Courtesy of WOWSA, Huntington Beach, California.

The three-man relay team of Chris Kraus, Brian Ross, and Rick Gaenzle has a specific goal.

The men want to become the first relay team to complete the Oceans Seven. After crossing the Tsugaru Channel, Molokai Channel, English Channel, North Channel, and Strait of Gibraltar, they have two channels remaining: the Cook Strait and the Catalina Channel.

But the trio faced an unanticipated problem en route to their Oceans Seven: the Catalina Channel Swimming Federation only accepts six-person relays. 2-person, 3-person, 4-person, or 5-person relays are acceptable in the Tsugaru Channel, Molokai Channel, English Channel, North Channel, Strait of Gibraltar, and Cook Strait , but only 6-person relays are acceptable in the Catalina Channel.

So how did the trio squeeze a 6-person relay out of a 3-man team?

With ingenuity and flexibility. But acceptance also required months of discussions and brainstorming and a final acceptance vote by the Catalina Channel Swimming Federation board of directors.

Last week, Kraus, Ross, and Gaenzle achieved their goal with the support of the Federation and a lot of helpful teammates.

We did it,” emailed Gaenzle. “Our unofficial time was 9 hours 39 minutes. We left Doctor’s Cove [on Catalina Island] around 10:50 pm Thursday and we landed on the mainland at the usual spot on Friday am. It was a great swim and tons of fun with a good group and the tandem swimmer match-up that worked out really well.”

The obstacle was significant and the solution was elegant, but still fraught with the possibility of failure. The issue was resolved when the 3-man relay recruited more teammates and then they split themselves into two. Kraus, Ross, and Gaenzle swam on Team 1 as the first 3 swimmers in the rotation and then switched teams and swam on Team 2 as the last 3 swimmers in the rotation. The relays swam in tandem formation, swimming at the same pace side-by-side between a kayaker and the escort boat, so Kraus, Ross and Gaenzle were able to swim continuously as a 3-man team from island to mainland. The key point was when the trio swapped positions from Team 1 to Team 2 at the halfway point. It was a brilliant solution as the Catalina Channel Swimming Federation observed and ratified each successful 6-man relay team crossing. “The Federation will not ratify our three-man relay, but we have effectively accomplished a 3-man crossing within the Federation’s relay guidelines and rules,” explains Gaenzle.
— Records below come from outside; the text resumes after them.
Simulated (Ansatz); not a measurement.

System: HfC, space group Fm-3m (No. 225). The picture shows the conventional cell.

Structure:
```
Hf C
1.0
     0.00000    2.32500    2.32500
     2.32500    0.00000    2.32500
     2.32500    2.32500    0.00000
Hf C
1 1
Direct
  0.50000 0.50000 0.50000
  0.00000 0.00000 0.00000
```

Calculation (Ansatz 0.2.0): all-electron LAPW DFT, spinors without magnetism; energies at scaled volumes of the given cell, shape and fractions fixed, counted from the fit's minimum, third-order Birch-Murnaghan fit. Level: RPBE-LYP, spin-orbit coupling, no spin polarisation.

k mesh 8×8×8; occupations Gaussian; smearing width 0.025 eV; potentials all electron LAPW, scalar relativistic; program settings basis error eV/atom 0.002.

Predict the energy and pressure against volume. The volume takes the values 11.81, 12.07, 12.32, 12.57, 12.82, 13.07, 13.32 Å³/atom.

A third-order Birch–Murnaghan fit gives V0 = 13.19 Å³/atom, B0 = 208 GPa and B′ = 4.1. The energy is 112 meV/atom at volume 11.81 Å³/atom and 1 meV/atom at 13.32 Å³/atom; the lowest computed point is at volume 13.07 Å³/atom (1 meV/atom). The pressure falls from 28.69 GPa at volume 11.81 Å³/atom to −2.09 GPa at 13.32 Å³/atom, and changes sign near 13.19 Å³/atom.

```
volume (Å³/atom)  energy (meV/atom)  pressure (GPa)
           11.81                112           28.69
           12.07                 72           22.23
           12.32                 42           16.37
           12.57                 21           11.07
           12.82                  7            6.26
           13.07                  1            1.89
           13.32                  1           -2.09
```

Aboard Captain Pittman’s Outrider, the Machine Men Team 1 included Chris Kraus, Rick Gaenzle, Brian Ross, Fred Powell (a San Diego-based triathlete and a high school classmate of Ross), Bill Ireland (a local open water swimmer from Los Angeles), and Tom Hecker (an Oceans Seven swimmer and Catalina Channel Swimming Federation committee member).

The Machine Men Team 2 included Fred Powell, Bill Ireland, Tom Hecker, Chris Kraus, Rick Gaenzle, Brian Ross with kayakers Dan Simonelli and Guy Morgan (shown in Team 2 photo above).

Upper photo shows sunrise with Guy Morgan as guide and Bill Ireland and Rick Gaenzle swimming.